> > Sorting in smaller batches that better fit into CPU cache.
>
> More reading yielded that we are looking for cache-oblivious
> sorting algorithm.
Since David referred to L3 size as the starting point of a possible configuration parameter, that's actually cache-conscious.
> One the papers[1] mentions that in quick sort, whenever we reach size which can fit in cache,
> instead of partitioning it further, we can do insertion sort there itself.
> > Memory-tuned quicksort uses insertion sort to sort small subsets while they are in
> > the cache, instead of partitioning further. This increases the instruction count,
> > but reduces the cache misses
>
> If this looks step in right direction, I can give it a try and do more reading and experimentation.
I'm not close enough to this thread to guess at the right direction (although I hope related work will help), but I have a couple general remarks:
1. In my experience, academic papers like to test sorting with register-sized numbers or strings. Our sorttuples are bigger, have complex comparators, and can fall back to fields in the full tuple.
2. That paper is over 20 years old. If it demonstrated something genuinely useful, some of those concepts would likely be implemented in the real-world somewhere. Looking for evidence of that might be a good exercise.

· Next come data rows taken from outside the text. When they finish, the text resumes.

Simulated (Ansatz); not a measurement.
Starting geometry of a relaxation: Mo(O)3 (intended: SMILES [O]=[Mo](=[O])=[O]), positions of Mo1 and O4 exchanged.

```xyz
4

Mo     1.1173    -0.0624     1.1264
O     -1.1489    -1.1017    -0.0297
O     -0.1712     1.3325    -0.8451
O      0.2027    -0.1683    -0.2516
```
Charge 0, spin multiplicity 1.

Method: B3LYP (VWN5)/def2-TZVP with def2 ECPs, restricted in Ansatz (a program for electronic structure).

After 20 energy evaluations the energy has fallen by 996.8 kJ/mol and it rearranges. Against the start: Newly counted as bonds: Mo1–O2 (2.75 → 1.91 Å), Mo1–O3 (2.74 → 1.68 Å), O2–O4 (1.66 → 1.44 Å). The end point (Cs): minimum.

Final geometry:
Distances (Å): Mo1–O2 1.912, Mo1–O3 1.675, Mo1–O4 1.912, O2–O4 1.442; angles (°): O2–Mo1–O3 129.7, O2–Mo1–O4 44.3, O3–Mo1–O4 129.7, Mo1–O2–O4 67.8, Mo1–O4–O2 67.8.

3. 20 year-old results may not carry over to modern hardware.
4. Open source software is more widespread in the academic world now than 20 years ago, so papers with code (maybe even the author's github) are much more useful to us in my view.
5. It's actually not terribly hard to make sorting faster for some specific cases -- the hard part is keeping other inputs of interest from regressing.
6. The bigger the change, the bigger the risk of regressing somewhere.